Seriously though, I think the system is skewed against teachers (and for that matter against numerous other labor-intensive professions). I’m all for capitalism and the free market, but something’s not right when large segments of society are left out.

Nowadays a business faces fierce competition: a reputable academy offers classes for X amount, but another less reputable one undercuts it because they pay their (less qualified) teachers less. This sort of cut-throat capitalism tends to drive prices down to the detriment of qualified teachers and of our students, who settle for second-rate teaching.

So what’s the solution? I sometimes think that forming some sort of TEFL union in Madrid (or for all of Spain) might help. The question is, how much real power would it have to regulate the quality of teachers and get us living wages? How would we get it off the ground? I don’t have the answers.

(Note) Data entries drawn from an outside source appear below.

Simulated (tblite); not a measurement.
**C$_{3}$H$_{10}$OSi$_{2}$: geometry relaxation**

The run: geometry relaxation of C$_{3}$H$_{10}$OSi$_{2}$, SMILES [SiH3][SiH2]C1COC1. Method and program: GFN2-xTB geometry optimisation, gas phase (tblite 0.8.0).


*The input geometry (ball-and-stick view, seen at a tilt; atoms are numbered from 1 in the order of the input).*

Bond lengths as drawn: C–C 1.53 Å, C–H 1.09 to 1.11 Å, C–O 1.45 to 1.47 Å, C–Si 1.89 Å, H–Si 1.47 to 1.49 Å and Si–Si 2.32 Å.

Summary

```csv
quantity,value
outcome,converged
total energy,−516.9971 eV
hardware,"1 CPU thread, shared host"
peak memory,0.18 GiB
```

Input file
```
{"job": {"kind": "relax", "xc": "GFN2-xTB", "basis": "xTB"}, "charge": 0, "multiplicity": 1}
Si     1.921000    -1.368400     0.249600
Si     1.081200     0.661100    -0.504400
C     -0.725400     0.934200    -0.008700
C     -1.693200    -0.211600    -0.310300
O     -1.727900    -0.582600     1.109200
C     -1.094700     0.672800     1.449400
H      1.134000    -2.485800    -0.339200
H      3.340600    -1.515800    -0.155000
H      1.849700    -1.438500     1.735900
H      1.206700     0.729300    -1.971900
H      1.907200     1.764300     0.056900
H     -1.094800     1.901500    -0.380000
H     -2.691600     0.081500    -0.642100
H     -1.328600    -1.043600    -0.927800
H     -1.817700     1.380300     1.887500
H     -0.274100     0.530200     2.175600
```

I’m not one to preach doom and gloom, but sometimes the riots in Paris and Greece come to mind. Why did those people go haywire like that? OK, I’m not an expert on this, but it may be there’s a lot of pent up anger out there from this economic underclass working in labor-intensive professions or unemployed, and the victims of the inequalities of capitalism, which is becoming increasingly elitist, especially in the USA where (according to one source) 5% of the population controls 85% of the wealth. Of course resorting to violence is a huge mistake, so these people need to be empowered and brought on board.

I know I’d be happier if I could ply my trade without the feeling that if I want greater economic well-being, my main option is “getting out of teaching”.